Friday 21 September 2001

IT'S NOT SUPRISING WE'RE ALL SCARED

Paul Anderson, Tribune column, 21 September 2001

The ramifications of the vile outrages in New York and Washington are immense: on that everyone agrees. But what will happen next is anything but obvious. As I write, the United States and its allies are preparing for action, but what exactly it will comprise is unclear. It seems most likely that we will see an armed attack on targets associated with Osama bin Laden, along with a determined effort to overthrow the Taliban regime in Afghanistan that has given him sanctuary.

But an all-out assault on Iraq, apparently given serious consideration by the Bush administration last week, cannot be entirely ruled out. Then there are the possibilities of a social explosion in Pakistan or the Occupied Territories, or the use of weapons of mass destruction. And what if there are further terrorist atrocities in the US – or France, or Germany, or Russia, or Britain?

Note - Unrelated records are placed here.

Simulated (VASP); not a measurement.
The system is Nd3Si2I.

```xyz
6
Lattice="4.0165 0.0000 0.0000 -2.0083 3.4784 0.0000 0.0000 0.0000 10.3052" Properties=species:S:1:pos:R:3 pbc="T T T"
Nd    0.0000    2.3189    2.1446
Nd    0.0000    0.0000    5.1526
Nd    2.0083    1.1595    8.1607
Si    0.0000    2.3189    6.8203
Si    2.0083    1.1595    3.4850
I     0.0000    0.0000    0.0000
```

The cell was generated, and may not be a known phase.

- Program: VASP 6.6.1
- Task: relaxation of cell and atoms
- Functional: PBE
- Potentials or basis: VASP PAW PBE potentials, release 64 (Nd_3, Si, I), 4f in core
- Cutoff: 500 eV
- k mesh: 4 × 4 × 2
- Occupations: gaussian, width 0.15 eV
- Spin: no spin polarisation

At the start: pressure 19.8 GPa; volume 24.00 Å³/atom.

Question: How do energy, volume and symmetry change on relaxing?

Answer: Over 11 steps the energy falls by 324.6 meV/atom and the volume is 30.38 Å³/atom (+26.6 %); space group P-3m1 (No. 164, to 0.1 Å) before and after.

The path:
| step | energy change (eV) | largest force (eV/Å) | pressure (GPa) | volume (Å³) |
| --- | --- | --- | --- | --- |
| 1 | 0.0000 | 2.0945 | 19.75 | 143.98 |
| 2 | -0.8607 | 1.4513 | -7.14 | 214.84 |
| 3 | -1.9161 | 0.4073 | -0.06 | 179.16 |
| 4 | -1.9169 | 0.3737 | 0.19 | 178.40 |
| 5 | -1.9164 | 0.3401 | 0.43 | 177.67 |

In the circumstances, it is hardly surprising that the left throughout the west has been jittery. The mainstream left response to the September 11 attacks, in Britain as elsewhere, was one of horror at the inhumanity of the terrorists and sympathy for the victims. A handful of cretino-Leninists and anti-globalisation activists – and, to its eternal shame, the New Statesman – celebrated imperialist pig Amerika getting its comeuppance at the hands of the oppressed, but these were marginal voices, as they deserve to remain.

In the fortnight and more since those shocking, spectacular pictures appeared on the world's television screens, their full impact has sunk in. The rhetoric of the politicians, for a change, articulates a mood among the whole population. This was an attack on our very civilisation, in that it targeted and destroyed the sense of safety that we took for granted most of the time in most of the developed world. Now, we dream nightly of dying in terrorist outrages – or of our children or our friends or our parents dying – and our feelings of disgust and empathy have been edged by doubt and fear.

The biggest worry is that America will do something stupid that makes matters even worse – which on past experience is far from unlikely. Over the past 100 years, the period in which the US has been the world's greatest power, America has on occasion been the shining beacon to the world evoked by the leader-writers of the Times and the Telegraph – most importantly in the 1940s, when it played a key role both in defeating Hitler and in containing Stalin in Europe, but also more recently in the Balkans, where without its intervention Slobodan Milosevic and his vile cronies would now have established an ethnically cleansed Greater Serbia.

The US has also, however, been a cynical villain, supporting at different times a plethora of vicious right-wing regimes, anti-democratic coups d'etat and terrorists. And even when it has acted on the international stage with the best of intentions, its efforts have often had effects radically different from those it desired. Its support for Israel's right to exist, for Afghanistan's right to national self-determination or for the containment of Saddam Hussein since the Gulf war – to take just the three examples most relevant to the current crisis – cannot be dismissed simply as imperialist power-projection. All were, and remain, worthy causes.

But the means used by the US in their pursuit – backing Israel uncritically, arming the most fanatical mujahedin, imposing sanctions that hit the Iraqi people rather than the regime – have had massive unintended consequences: the growth of Hamas in the Occupied Territories, the rise of the Taliban and Osama bin Laden in Afghanistan, the consolidation of Saddam's position in Iraq.

It is by no means inevitable that the "war on terrorism" declared by George Bush and subsequently joined by Britain and dozens of other countries will rebound so terribly. As long as military action by the coalition is precisely directed at Bin Laden and other perpetrators of terrorism – in other words, as long as civilian casualties are minimal – it is entirely possible that there will be few if any bad unintended consequences. On the other hand, it is all too easy to imagine a scenario in which the terrorists are unharmed and indiscriminate killing of civilians provokes a wave of anti-western indignation throughout the Islamic world, recruiting thousands to the fanatics' ranks who unleash a wave of terror that makes September 11 seem puny.

At least some members of the US administration are aware of the dangers – notably Colin Powell, the secretary of state – as indeed are Tony Blair and the other European leaders that have rallied to America's side.

So far, thankfully, it seems that their pressure for restraint has been successful. How long it will remain so is, however, unclear. We live in nerve-racking times.